I’m just going to say it, I’m circumcised.
In other words, I’m Jewish.
I was raised Jewish. I married my Jewish husband under a chuppa (Google it). We’re raising our son Jewish. I love a good bagel. I eat gefilte fish and sweet kugel more than once a year. I was Bar Mitzvahed not once, but twice. (Oh, the joys of divorced parents.) I know to bring a jacket no matter what the temperature. Every diner in the tri-state area that serves good matzoh ball soup is on my speed dial. And if there’s still any doubt of my Jewish-ness, I have every Bob Dylan, Bette Midler, Billy Joel and Barbra record to prove it. But the truth is I’m more than just culturally Jew-ish. From a very young age, my parents shaped my Jewish identity with thought, care and enlightenment. And the foundation they’ve instilled in me will never go away.
The question is: can I be Jewish and still expose my 5-year old son to the joys of the Christmas season?
When I was growing up in my family, the answer was no. We were Jews and Christmas was for Christians. Who can argue with that logic? My parents did everything they could to create special Chanukah memories for us with fun childhood rituals. I’ll never forget the taste of mom’s just-greasy-enough potato latkes, lighting the menorah, spinning little wooden dreidels and finding golden Chanukah gelt (chocolate coins) at the bottom of my gift bags. But as much as they did to make “The Celebration of Lights” exciting for us, realistically, it is impossible to outshine Christmas.
It was an unfair competition. The Christmas spirit was everywhere, even at school. Red and green decorations dangled from the ceilings of every classroom. A large decorated tree outfitted the main hall and a smaller one greeted students entering the cafeteria. In art class I made Christmas tree ornaments, in English class I wrote Christmas stories and in music class, I sang Christmas carols. But while Christmas fever swept through almost everyone I knew, in many ways, it passed right by me … because while I participated in all these festivities, I wasn’t really supposed to enjoy them simply because I was Jewish.

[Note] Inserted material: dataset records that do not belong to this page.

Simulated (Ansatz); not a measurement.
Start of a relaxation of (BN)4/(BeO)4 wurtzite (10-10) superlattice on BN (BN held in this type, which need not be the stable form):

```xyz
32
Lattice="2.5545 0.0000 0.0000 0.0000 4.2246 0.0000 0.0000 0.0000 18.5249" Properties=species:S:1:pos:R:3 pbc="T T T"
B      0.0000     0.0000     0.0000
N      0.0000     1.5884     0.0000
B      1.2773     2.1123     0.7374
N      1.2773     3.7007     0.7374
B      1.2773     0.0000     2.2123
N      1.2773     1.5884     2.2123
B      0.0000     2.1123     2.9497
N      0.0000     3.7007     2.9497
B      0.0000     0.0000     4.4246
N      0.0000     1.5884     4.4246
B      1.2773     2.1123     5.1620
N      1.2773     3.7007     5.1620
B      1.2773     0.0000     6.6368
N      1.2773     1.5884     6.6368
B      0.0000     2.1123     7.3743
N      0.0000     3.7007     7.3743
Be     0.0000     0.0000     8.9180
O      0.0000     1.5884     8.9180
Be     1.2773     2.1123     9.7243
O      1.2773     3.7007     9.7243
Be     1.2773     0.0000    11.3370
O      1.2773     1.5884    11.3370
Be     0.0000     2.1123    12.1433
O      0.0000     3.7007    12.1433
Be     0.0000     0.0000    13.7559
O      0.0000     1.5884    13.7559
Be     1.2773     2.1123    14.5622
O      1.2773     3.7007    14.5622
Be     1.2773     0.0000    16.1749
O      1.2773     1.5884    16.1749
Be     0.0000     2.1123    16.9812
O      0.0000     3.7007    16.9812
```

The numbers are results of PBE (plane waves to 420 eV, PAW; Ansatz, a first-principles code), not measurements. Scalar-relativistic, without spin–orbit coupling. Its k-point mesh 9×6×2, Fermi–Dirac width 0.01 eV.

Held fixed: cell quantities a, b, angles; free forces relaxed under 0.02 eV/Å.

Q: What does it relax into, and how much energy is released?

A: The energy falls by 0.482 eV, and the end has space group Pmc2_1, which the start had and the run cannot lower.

There’s always been two types of Christmas — the age-old religious celebration and the modern, more inclusive, secular one. For me, as a young Jewish boy, Christmas was clearly never about commemorating the birth of Jesus; it stood for something entirely more significant and inspirational. It symbolized all the festive traditions associated with the holiday season … like time off from school with no homework, snowball fights, door-to-door carolers, dinners with family, advent calendars, Claymation TV specials, writing letters to the North Pole, parties with friends, and of course wishing for world peace. It evoked the feeling of crisp winter weather, freshly baked cookies, nutmeg-y eggnog and crying on rent-a-Santa’s lap at the mall. It was decorating fragrant trees, wrapping presents and putting gaudy lights all over your house … and of course it all happened to the tune of Whitney’s “Do You Hear What I Hear” blasting from the speakers. It represented all these happy things for everyone.
Everyone, it seemed, but me.
Once I became a father, my husband and I began to think about how we’d explain to our son that he doesn’t get to celebrate Christmas, as was told to me when I was his age. It was hard for us to imagine looking him in the eye and telling him that he doesn’t get to sit on Santa’s lap like the rest of his friends from school, or set out a variety of cookies and milk for Santa’s busy night. How could we deliberately break his heart in two when he asked for a holiday tree filled with presents like he saw on the Mickey Mouse Christmas Special? I mean, at this rate we should’ve just had our names legally changed to Grinch and Scrooge.
The more we thought about it, we wondered if there was a way to have the best of both worlds. Could we take part in these non-religious traditions without threatening our Judaism? Is there a way for us non-Christians to take the concept of Christ out of Christmas? These rhetorical questions are not about being politically correct. I’m in no way trying to marginalize the biblical side of Christmas that’s important to many people in my life; I just don’t see what’s so offensive about us Jews embracing the joys of the holiday festivities. Isn’t celebrating diversity and inclusiveness really about using the holiday time to be with friends and family to build understanding and awareness about others?
So back to the question at hand — can I be Jewish and still expose my 5-year old son to the joys of the Christmas season?
There’s no right or wrong answer. It may be difficult for some families to celebrate certain traditions without making a strong statement of faith. And I totally respect and understand that. But for me and my family, the holiday season is about instilling a deep-rooted understanding of our Jewish heritage — and the true meaning of Chanukah — while also explaining to Max how other people celebrate their holidays. We want him to realize that everyone has different ideas, thoughts and beliefs about their religion and the traditions that accompany them. So while Max will probably never see his Daddy kissing Santa Claus, he will certainly be allowed to experience the joys of the holiday season and partake in aspects of Christmas without any shame or guilt. And by doing so, Max will have a greater respect for our differences by being able to share in other people’s traditions. Isn’t that what it’s all about?
At the end of the day, there’s nothing wrong with enjoying Mariah’s Christmas albums (all 37 of them) or indulging in a few green and red wrapped Hershey’s Kisses by the fireplace. It doesn’t make us any less Jewish. Nor do I think bringing a Chanukah-themed holiday tree into our home should be considered sacrilege. Every family needs to find its own balance. We’ve found ours. Please don’t judge us for it.
Now if you’ll excuse me, The Preacher’s Wife is on Showtime.